The Premium AI enrichment features can be best viewed as a collection of stateless AI functions/transforms that can be used by Power BI users in their data integration pipelines used by a Power BI dataset or dataflow. Note that these functions can also be accessed from current dataflow/dataset authoring environments in the Power BI Service and Power BI Desktop. These AI functions/transforms always run in a Premium workspace/capacity. These functions are surfaced in Power BI as a data source that requires an Azure AD token for the Power BI user who is using the AI function. These AI data sources are special because they do not surface any of their own data and they only supply these functions/transforms. During execution, these features do not make any outbound calls to other services to transmit the customer's data. Let us look at the Premium scenarios individually to understand the communication patterns and relevant security-related details pertaining to them.
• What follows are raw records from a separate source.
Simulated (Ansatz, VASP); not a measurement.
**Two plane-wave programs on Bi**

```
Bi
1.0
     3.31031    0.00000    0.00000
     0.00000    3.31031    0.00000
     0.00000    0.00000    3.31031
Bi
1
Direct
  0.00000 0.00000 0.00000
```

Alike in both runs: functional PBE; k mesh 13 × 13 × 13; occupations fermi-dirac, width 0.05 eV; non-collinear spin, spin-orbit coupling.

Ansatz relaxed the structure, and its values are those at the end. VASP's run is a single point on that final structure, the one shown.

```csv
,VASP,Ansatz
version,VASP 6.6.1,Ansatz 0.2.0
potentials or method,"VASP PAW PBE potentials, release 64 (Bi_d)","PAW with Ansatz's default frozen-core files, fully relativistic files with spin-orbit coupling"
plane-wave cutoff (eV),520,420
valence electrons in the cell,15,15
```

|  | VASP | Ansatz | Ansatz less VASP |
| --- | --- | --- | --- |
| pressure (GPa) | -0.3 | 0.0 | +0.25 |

For training and applying an AutoML model, Power BI uses the Azure AutoML SDK and runs all the training in the customer's Power BI capacity. During training iterations, Power BI calls an experimentation AzureML service to select a suitable model and hyper-parameters for the current iteration. In this outbound call, only relevant experiment metadata (e.g. accuracy, ml algorithm, algorithm parameters, etc.) from the previous iteration is sent. The AutoML training produces an ONNX model and training report data that is then saved in the dataflow. Later, Power BI users can then apply the trained ML model as a transform to operationalize the ML model on a scheduled basis. For TextAnalytics and ImageTagging APIs, Power BI does not directly call the CognitiveServices service APIs, but rather uses an internal SDK to run the APIs in the Power BI Premium capacity. Today these APIs are supported in both Power BI dataflows and datasets. While authoring a dataset in Power BI Desktop, users can only access this functionality if they have access to a Premium Power BI workspace. Hence customers are prompted to supply their Azure AD credentials.
This section outlines advanced security features in Power BI. Some of the features have specific licensing requirements. See the sections below for details.
A service tag represents a group of IP address prefixes from a given Azure service. It helps minimize the complexity of frequent updates to network security rules. Customers can use service tags to define network access controls on Network Security Groups or Azure Firewall. Customers can use service tags in place of specific IP addresses when creating security rules. By specifying the service tag name (e.g., PowerBI) in the appropriate source or destination (for APIs) field of a rule, customers can allow or deny the traffic for the corresponding service. Microsoft manages the address prefixes encompassed by the service tag and automatically updates the service tag as addresses change.
Private Link integration
Azure networking provides the Azure Private Link feature that enables Power BI to provide secure access via Azure Networking private endpoints. With Azure Private Link and private endpoints, data traffic is sent privately using Microsoft's backbone network infrastructure, and thus the data doesn't traverse the Internet.
Private Link ensures that Power BI users use the Microsoft private network backbone when going to resources in the Power BI service.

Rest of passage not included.